(a week in june)
Rather than a singular Secret Restaurant event, this entry serves to document my time as an artist in residence at Hannon Welch's Residency In The Garden program. I am blessed with the school calendar schedule, and was able to spend my first week off for the summer thinking about, cooking, and sharing food. Now, half a year later, I'd love to share the experience with you.
With the help of some good friends Hannon designed and built this outdoor canvas tent room, to be occupied by a different artist each month of the summer. I was the first resident, moving my outdoor kitchen in mere hours after the structure was complete.
The studio was in the backyard of a house nicknamed The Hideout, where friends of mine have lived for years. It is about a 10 minute stroll from my house. I'd rise very early each day, water and tend my garden, then stroll down to their garden for the day.
I'd start by editing recipes and photos for my cookbook, Myrtlewood: home cooking from the Pacific Northwest. After an hour or two at the desk, I'd get to work doing prep work for the day's lunch. The idea was to make a lunch every day from Elizabeth David's Summer Cooking (1955). Elizabeth David was an English food writer who can be credited for giving English and American readers the confidence they needed to try out "exotic" french, Italian, and Mediterranean dishes. Summer Cooking is her collection of casual, thoughtful food, and has been a favorite for a long time. I thought if I spent each day working on my own book, I'd want to make Elizabeth's food for lunch, to sort of have a mentor figure on my shoulder.
Each day of the residency had a different guest or guests who had signed up for lunch. The lunches were free to the guests and were funded/supplied entirely from Hannon's food stamps, my garden, and the garden at The Hideout. These guests shared reviews of the experience, which you can read, along with the menu for that day, down below. The square Instagramy-photos were taken by me in the moment. Scroll way down for a gorgeous gallery shot by our usual photographer, Peter Schweitzer.
After lunch, I'd go back to writing at the desk, usually returning home or being out in the world for dinner, then whenever I could I'd do one more session by lamplight, cassette tapes quietly humming along with the buzzing of the summer night.
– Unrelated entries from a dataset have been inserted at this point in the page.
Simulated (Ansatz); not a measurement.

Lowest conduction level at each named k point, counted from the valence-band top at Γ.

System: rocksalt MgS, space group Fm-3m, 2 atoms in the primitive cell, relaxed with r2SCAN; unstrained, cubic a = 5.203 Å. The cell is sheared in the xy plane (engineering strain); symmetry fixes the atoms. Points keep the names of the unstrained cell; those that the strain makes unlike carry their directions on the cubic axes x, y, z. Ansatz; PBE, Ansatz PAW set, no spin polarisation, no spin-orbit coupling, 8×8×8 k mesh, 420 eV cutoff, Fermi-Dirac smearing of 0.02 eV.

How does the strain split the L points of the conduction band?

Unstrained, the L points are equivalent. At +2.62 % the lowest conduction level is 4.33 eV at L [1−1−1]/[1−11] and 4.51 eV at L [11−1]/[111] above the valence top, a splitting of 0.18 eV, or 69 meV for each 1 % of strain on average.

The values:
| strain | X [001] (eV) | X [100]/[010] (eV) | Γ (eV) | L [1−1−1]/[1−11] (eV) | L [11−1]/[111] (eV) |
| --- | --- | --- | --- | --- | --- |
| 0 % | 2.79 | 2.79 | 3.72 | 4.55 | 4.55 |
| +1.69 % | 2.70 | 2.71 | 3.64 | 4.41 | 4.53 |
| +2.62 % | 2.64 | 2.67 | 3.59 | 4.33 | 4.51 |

The experience very much echoed the one I had in 2011, working and cooking on a farm in New Hampshire with friends from college.
The week culminated with an evening garden party, where the whole Secret Restaurant crew took on the desserts from Summer Cooking using the bounty we could get our hands on. See #61 to read about and scope it!
A salad made entirely from greens available in the garden on site. Orach, pea tendrils, mache, and nasturtium. A light dressing of lemon, olive oil, flaky salt, and a touch of mustard.
E.D.'s beautifully simple recipe for a meltingly tender, buttery potato under a crisp edge.
From E.D.'s recipe for 'Cucumber and Chive Salad,' where at the very end she says, offhandedly, "A plain cucumber salad with no dressing at all other than a few drops each of olive oil and tarragon vinegar is equally delicious."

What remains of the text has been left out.